PRESIDENT TRUMP has confirmed 12 nominees to judgeships on the federal courts of appeals — more than any other modern president achieved during his first year. Yet while Republicans may pride themselves on this record, a string of recent embarrassments shows that the Senate is rushing too quickly through Mr. Trump's choices.
The White House announced last week that it would not be moving forward with two nominees for district court posts, Brett Talley of Alabama and Jeff Mateer of Texas. Mr. Talley and Mr. Mateer faced resistance from Senate Judiciary Committee Chairman Charles E. Grassley (R-Iowa) and Sen. John Neely Kennedy (R-La.) — though both senators voted in support of Mr. Talley's nomination before the committee.

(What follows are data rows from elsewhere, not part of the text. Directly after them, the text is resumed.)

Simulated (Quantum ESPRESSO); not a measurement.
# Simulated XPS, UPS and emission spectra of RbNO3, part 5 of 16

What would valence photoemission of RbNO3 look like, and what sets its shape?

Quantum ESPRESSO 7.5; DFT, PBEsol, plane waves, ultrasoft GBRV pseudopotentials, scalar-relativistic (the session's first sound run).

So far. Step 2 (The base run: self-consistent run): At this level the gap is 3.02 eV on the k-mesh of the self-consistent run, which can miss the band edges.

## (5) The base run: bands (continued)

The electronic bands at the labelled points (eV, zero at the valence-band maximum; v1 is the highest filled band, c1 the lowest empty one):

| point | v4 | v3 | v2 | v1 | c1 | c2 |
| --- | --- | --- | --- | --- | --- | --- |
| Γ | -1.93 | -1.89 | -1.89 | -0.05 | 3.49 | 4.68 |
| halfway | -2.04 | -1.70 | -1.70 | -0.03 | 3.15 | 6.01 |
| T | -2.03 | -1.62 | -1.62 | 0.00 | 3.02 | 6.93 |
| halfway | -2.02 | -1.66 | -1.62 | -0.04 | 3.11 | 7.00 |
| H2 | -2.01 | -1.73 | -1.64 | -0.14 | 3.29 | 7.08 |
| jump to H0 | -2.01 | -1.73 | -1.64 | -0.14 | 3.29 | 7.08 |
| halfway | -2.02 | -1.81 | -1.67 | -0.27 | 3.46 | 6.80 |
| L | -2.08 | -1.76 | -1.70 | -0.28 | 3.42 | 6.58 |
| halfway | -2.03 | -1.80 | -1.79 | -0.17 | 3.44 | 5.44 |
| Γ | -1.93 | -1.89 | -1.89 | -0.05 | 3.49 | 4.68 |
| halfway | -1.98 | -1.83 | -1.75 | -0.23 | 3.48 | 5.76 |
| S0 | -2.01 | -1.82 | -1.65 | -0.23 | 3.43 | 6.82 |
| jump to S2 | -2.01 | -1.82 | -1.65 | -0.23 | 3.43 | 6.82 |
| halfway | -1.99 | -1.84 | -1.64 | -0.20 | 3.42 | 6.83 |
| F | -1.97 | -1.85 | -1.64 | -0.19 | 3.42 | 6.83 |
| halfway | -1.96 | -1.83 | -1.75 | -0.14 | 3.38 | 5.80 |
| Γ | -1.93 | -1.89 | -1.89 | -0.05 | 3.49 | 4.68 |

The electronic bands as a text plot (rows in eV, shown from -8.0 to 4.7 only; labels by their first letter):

The case of Mr. Mateer, who referred to transgender children as "Satan's plan," is the less concerning of the two. Before Mr. Mateer went far in the confirmation process, questions arose over whether he had failed to disclose his hateful comments. By the time Mr. Trump withdrew his support, Mr. Mateer had yet to even file the paperwork required for his committee hearing.
Mr. Talley, on the other hand, is a case study of how the confirmation process has broken down. Unanimously rated "not qualified" to be a judge by the American Bar Association, he has never tried a case or filed a motion in federal court. His hobbies have included ghost-hunting and right-wing political blogging. Yet he won the support of every Republican on the Judiciary Committee. Mr. Grassley, Mr. Kennedy and even Mr. Talley's home-state Sen. Richard C. Shelby (R-Ala.) balked only when it surfaced that the nominee had failed to disclose both his wife's work with White House Counsel Don McGahn and a number of his contentious Internet comments — including one defending "the first KKK."
We are glad that these senators raised concerns about Mr. Talley's nomination and that the White House heeded their warnings. But it should not have taken these revelations about Mr. Talley's lack of candor to make clear his lack of qualification for a lifetime appointment to the bench. Going forward, the committee must take Mr. Talley's nomination as a reminder of its responsibility to vet nominees thoroughly and carefully instead of rubber-stamping the president's selections.
Republicans may already have learned their lesson, as we saw when Mr. Kennedy aggressively quizzed Matthew Spencer Petersen on his courtroom knowledge during Mr. Petersen's confirmation hearing for a position on the U.S. District Court for the District of Columbia. The nominee proved unable to answer even basic legal questions. Mr. Petersen, currently chair of the Federal Election Commission, may well be an excellent election lawyer. But he is clearly unqualified to be a federal judge.
We hope that Mr. Kennedy continues to hold nominees to the high professional standard appropriate for a lifetime appointment — and that his Republican colleagues, including Mr. Grassley, share that commitment. The committee can start by calling back Thomas Farr, the nominee for the U.S. District Court for the Eastern District of North Carolina, to explain discrepancies regarding his knowledge of a voter-suppression effort by then-Sen. Jesse Helms's 1990 campaign.